Carla-Semantic-Segmentation

This repository holds my dissertation project during my time at the University of Bristol titled 'Deep Learning for Semantic Segmentation'.

Video demonstration of the proposed architecture predicting the semantic segmentation image, while driving in Town 3 of Carla.

Summary

Simulator: Carla ver 0.9.5

Data preprocessing: Created front-view image representations of the Lidar Data, augment the collected datasets to create the different classes for the Warning Model

Data augmentation: Random rotations, translations, blur, brightness, occlusions.

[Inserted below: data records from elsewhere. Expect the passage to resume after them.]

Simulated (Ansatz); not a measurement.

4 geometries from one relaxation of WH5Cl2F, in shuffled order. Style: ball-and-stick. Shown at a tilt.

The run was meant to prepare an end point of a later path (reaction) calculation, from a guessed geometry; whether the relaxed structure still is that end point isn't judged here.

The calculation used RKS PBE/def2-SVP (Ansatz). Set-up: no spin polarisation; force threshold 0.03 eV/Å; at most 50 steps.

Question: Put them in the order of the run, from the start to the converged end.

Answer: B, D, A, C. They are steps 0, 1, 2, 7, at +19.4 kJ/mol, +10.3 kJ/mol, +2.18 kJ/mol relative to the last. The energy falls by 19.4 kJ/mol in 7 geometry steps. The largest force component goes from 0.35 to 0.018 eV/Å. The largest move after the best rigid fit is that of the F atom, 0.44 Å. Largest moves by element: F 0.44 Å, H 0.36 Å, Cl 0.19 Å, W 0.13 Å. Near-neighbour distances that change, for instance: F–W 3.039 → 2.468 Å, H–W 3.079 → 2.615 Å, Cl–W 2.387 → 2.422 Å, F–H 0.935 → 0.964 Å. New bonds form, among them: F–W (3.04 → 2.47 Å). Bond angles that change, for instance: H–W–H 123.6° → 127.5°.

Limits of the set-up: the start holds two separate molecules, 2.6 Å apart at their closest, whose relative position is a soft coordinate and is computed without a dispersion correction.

Architecture: Modified U-net & custom CNN.

Datasets

Three different datasets were recorded in total. The first dataset that was collected consisted of 6,000 frames. It was recorded in Town 3 under clear weather conditions. In order to improve accuracy and robustness, a larger dataset with 30,000 frames was collected.

The simulation was set to run at 30 FPS; however, the recording was happening at a much slower rate (2-3 FPS). It took roughly four and a half hours to gather the data; however, the dataset only represents roughly 17 minutes of driving with the "ego-vehicle". The datasets included both the training and validation data for the DNNs. Again, this dataset was collected in Town 3, but with using all possible weather conditions, iterating every 2000 frames.

Lastly, a third dataset was collected, consisted of 6,000 frames, using six different kinds of weather. The dataset was used for testing the different architectures and evaluating the performance of the system. Finally, the Python Client was redesigned in order to make it possible to run the prediction system in real-time without needing to pre-record any data.

It was discovered that it could be beneficiary to create a front-view image representation of the Lidar point cloud rather than using the whole point cloud. This has a benefit that the system only uses data that are actually needed for the segmentation process. Also, it was simpler to integrate them with existing image segmentation networks. The code for creating the Lidar image is located in the CarlaClient file.

Ouput:

Data Augmentation

For the warning model, in order to create the different classes; data augmentation was applied. However, instead of using data-augmentation to improve training performance, it was used to create the dataset containing different classes (rotation, blur, occlusion). The same dataset which was used for training the image segmentation model was augmented in four different ways. The dataset was divided into four equal-size parts, each containing 25% of the original dataset (7,500 images each). The first class contains the original images without applying any modification to them, which represent the quality standard that the system expects. The second class contains images that rotation or translation was applied to them, to simulate the event that the sensor was moved from its place. Next, blur or random lightness were applied to simulate potential malfunction of the sensor. Finally, black spots were applied to the images, to simulate potential occlusion from an object or due to sensor malfunction.

Architecture

One of the objectives of this project was to develop a DNN architecture that can predict the semantic segmentation map, which is required for planning and navigation in autonomous vehicles. A modified U-net network was used for predicting the segmentation map. The network's image input contains both the RGB and Lidar channels (256 x 512 x 6)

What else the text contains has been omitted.